A Recipe for the Perfect Fall Food Plot

   08.19.15

A Recipe for the Perfect Fall Food Plot

Planting food plots on your hunting property has many year-round benefits. The right food in the spring and summer can keep does and fawns on your property, where they will remain into the fall when bucks are cruising. Bucks will visit spring and summer food plots all year if they are in the right location and have secure cover nearby.

But if you want to plant a food plot that will bring deer in during the actual hunting season, one that will attract both bucks and does well into the fall and early winter, it’s hard to beat planting brassicas, a family of plants that have a lot of appeal when the deer are putting on weight for the upcoming winter.

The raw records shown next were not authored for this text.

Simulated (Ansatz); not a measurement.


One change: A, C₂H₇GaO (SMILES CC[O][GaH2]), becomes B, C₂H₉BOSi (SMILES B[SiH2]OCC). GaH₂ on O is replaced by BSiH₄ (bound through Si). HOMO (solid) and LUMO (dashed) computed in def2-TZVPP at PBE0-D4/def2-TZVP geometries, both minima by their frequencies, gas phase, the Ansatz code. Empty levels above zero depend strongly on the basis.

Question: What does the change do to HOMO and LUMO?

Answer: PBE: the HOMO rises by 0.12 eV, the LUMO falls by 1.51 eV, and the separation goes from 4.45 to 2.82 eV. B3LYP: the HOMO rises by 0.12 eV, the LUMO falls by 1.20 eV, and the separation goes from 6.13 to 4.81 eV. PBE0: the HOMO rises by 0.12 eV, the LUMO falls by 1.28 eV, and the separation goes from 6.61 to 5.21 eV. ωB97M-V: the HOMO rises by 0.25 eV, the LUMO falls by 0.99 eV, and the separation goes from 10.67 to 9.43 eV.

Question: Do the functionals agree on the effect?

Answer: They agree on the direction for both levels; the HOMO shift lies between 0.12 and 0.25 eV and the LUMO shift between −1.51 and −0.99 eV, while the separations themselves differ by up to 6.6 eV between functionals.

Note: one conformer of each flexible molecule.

The brassica family includes mostly vegetables with root tubers such as turnips, sugar beets, forage rape, and radishes. It also includes plants that are not commonly used for food plots such as cabbage, broccoli, and cauliflower. While these three are not usually considered food plot plants, deer do love them—just ask anyone who has tried to grow them in a garden that deer have access to.

Timing is everything

The key to success with brassicas, according to Don Higgins of Real World Wildlife Seed, is putting them in the ground at the right time. He says the plants are most palatable to deer once they have been hit with a hard frost. Freezing these plants sends sugars to the leaves, which really draws deer to them. If the plants get too big before a frost, the leaves become woody and not as attractive to deer.

Proper timing will depend on when you can expect the first hard frost. Here in northcentral Minnesota, I plant brassicas in late July, which gives them six to eight weeks of growth before the first frosts improve the attraction of the plants. The archery season begins in mid-September here, so the timing works out about right for early-season hunting.

Higgins is in central Illinois, and he plants around the first of September because their first frosts are normally in late October, similar to the majority of the Midwestern whitetail states. Time your plantings accordingly.

As the hunting season progresses, deer will continue to feed on the brassica leaves right up until either they are gone or they get covered with too much snow. Deer know food is there, so they will paw through a foot or more of snow to get to the leaves.

Once the leaves are gone, the freezing/thawing action of the plants has now made the bulbs much more palatable also. In the late part of deer season, even into January, deer will devour bulbs as long as they can get to them.

Plant a mix

Radishes and turnips are plants in the brassica family. A hard frost makes the leaves palatable and deer will eat them down to the nubs. In the winter, they will eat the bulbs too.
Radishes and turnips are plants in the brassica family. A hard frost makes the leaves palatable and deer will eat them down to the nubs. In the winter, they will eat the bulbs too.

It’s a good idea to plant a mix of the various kinds of bassicas. While turnips and radishes are not very palatable until they have experienced some freezing, sugar beets and forage rape will be eaten by deer right away. This helps spread out the length of the attractiveness of the food plot over a much longer period.

Higgins also recommends that you plant other foods in with brassicas. Some cereal grains (such as oats or triticale) are good choices because they will mature at different rates and add variety.

Many people know how much deer love brassicas, so they want to get as much in the ground as possible. Higgins warns against planting them too densely. They need space to grow those bulbs, he says, and if you plant too many seeds to the acre, they will be competing for space which will actually reduce the amount of overall food available.

Additonal advantages

Brassicas break up the soil for the following year; the bulbs will break through the toughest hardpan so the soil can hold water better. Planting brassicas helps aerate the soil so the following year’s plantings do better.

Breaking up the soil in this way will also release nutrients that cannot be accessed in any other way. The tubers can access nutrients that other plants cannot because the roots go so deep. When you see that bulb, you might think that’s a very shallow root, but these plants have a thin taproot that can go two to three feet deep to get water and nutrients.

Brassica plants have large leaves that provide lush forage and shade out weeds, making for an extremely attractive fall food source for deer.
Brassica plants have large leaves that provide lush forage and shade out weeds, making for an extremely attractive fall food source for deer.

The wide leaves of the sugar beets and turnips really help shade out weeds. The canopy they create significantly reduces the ability of weeds and undesirable grasses to get enough sunlight to thrive.

If you have a place to plant them, brassicas will definitely improve the quality of your deer herd, keep bucks on your property all through the fall, and offer you a chance to shoot one by putting them right where you want them.

Follow Bernie’s bowhunting adventures on his blog, bowhuntingroad.com.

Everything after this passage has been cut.